1. Open Manage > Background Agents and select the agent.
2. Review the Owners, Tools, Skills, and Rules sections.
3. Remove anything that is no longer required for the agent's stated purpose.
4. Confirm the owners are still active employees and add a backup owner.
5. Disable the agent if it is no longer needed.
6. Set a recurring calendar reminder (quarterly) to repeat this review.

Stale Vault Secret

Problem. A Vault secret has not been updated in at least 90 days.

Why it is a risk.

• Long-lived secrets are more likely to leak via screenshots, logs, dotfiles, or terminated employees.
• Some upstream providers (Stripe, AWS, GitHub Apps) require periodic rotation for compliance.
• Even if the secret has not leaked, rotating proves your rotation process actually works.

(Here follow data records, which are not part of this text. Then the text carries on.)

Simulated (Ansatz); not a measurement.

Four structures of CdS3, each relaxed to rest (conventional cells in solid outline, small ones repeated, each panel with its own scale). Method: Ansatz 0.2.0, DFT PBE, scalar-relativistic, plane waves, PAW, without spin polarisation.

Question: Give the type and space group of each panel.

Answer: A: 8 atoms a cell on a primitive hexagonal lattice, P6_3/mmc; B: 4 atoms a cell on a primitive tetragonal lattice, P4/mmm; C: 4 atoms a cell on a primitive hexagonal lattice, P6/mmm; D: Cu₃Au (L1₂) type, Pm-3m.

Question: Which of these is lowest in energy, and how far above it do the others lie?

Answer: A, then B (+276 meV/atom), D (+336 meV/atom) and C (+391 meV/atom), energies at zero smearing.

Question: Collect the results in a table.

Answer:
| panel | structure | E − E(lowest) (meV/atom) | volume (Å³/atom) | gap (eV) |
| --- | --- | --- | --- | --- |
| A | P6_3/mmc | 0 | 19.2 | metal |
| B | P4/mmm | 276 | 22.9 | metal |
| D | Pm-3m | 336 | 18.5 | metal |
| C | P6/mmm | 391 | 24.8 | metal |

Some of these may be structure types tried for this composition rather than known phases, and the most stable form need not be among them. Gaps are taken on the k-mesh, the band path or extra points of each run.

Example. A vault secret called STRIPE_LIVE_KEY is one year old. A former contractor still has a copy in their .env.bak file from when they had access. Because the secret has not been rotated, that copy still works.

How to solve it.

1. Open the upstream provider's dashboard (for example, Stripe, GitHub, AWS) and create a new credential.
2. Open Admin > Settings > Vault in Webrix.
3. Edit the affected secret and paste the new value. Click Save.
4. Confirm the integrations or MCP configurations that reference the secret with {{vault.SECRET_NAME}} still work.
5. Revoke the old credential at the upstream provider.
6. Add the secret name to your rotation calendar so it does not slip again.

Missing Machine User Credentials

Problem. A machine user does not have both a clientId and clientSecret configured under its client credentials.

Why it is a risk.

• Service-to-service automations may fall back to using a personal user's credentials, which is harder to audit and breaks when that user leaves.
• Without machine user credentials, scripts may store ad hoc tokens in environment files instead of using a managed flow.
• It is unclear who owns the integration because there is no dedicated identity.

Example. A nightly job uses a personal admin token instead of a machine user. The admin leaves the company, their account is disabled, and the nightly job silently fails for several days before anyone notices.

How to solve it.

1. Open Manage > Machine Users and select the affected machine user.
2. Click Generate Credentials (or Add Credentials) to create a new client ID and client secret.
3. Copy the secret immediately — it is shown only once. Store it in your runtime secret manager (Vault, AWS Secrets Manager, etc.).
4. Update the consumer to use the new client ID and secret.
5. Confirm the consumer authenticates successfully and emits expected audit events.
6. Document the owner of the machine user so future rotations have a clear contact.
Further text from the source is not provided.